Video gaming’s most coveted mark increases by 17,600

Nintendo

The world record high score in Donkey Kong, arguably the most coveted mark in competitive video gaming, appears to have been broken yet again. On Friday, Robbie Lakeman surpassed his own record, set a little more than a month ago, and is awaiting verification from Twin Galaxies, the ultimate arbiter of such feats.

Lakeman’s 1,247,700 score was broadcast in a three-hour, 49-minute livestream on Twitch on Friday. He overtook the 1,230,100 score he established back in December and was verified only yesterday. Both marks stretch the boundaries of what was has been theorized to be perfection in Donkey Kong. In 2016, Wes Copeland cracked the 1.2 million barrier, considering that the last frontier of high scores, and retired from competitive gaming. Yet since then, Lakeman has 1.2 million twice.

In the latest run, one sees that Lakeman knows how to exploit barrel jumping (and smashing) to extrude the most points out of a level until finishing it off right before the round timer expires. At the end, the cabinet is disassembled and its components examined to vouch for the record’s authenticity.

The mark comes as Twin Galaxies, the official source of video game high scores for Guinness World Records, and the top sanctioning body of high score records overall, is examining the marks claimed by Billy Mitchell, who was featured in the 2007 documentary The King of Kong: A Fistful of Quarters.

Twin Galaxies established a new challenge procedure this summer, and it was most recently used to invalidate a 35-year-old record in Activision’s Dragster for the Atari 2600, removing its holder from Guinness World Records in the process.

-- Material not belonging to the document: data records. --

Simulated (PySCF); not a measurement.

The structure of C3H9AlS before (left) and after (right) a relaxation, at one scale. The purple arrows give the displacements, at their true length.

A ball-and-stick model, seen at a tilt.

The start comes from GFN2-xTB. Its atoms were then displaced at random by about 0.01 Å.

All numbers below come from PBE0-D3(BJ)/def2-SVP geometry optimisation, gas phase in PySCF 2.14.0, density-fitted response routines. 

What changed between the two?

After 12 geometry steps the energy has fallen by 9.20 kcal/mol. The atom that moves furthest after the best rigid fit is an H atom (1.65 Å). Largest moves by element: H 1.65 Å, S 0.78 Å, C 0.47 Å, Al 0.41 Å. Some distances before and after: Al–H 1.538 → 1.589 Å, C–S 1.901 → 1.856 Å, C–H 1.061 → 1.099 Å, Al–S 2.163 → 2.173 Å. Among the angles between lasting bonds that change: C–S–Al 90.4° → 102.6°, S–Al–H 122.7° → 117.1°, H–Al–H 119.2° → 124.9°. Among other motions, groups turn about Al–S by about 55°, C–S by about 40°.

Twin Galaxies has not yet issued a ruling on Mitchell’s score of 1,062,800, set July 31, 2010; he’s accused of setting the mark on an emulator instead of playing a standard cabinet. The score is the 12th highest all-time, but Mitchell’s long-time notoriety — he has been competing for high scores on arcade games since the early 1980s — and status as the antagonist in the 2007 documentary, make his performances noteworthy. His high-score rivalry with Steve Wiebe, also featured in the film, was overtaken by Hank Chien in 2012, and all three were supplanted by Lakeman and Copeland in the years since.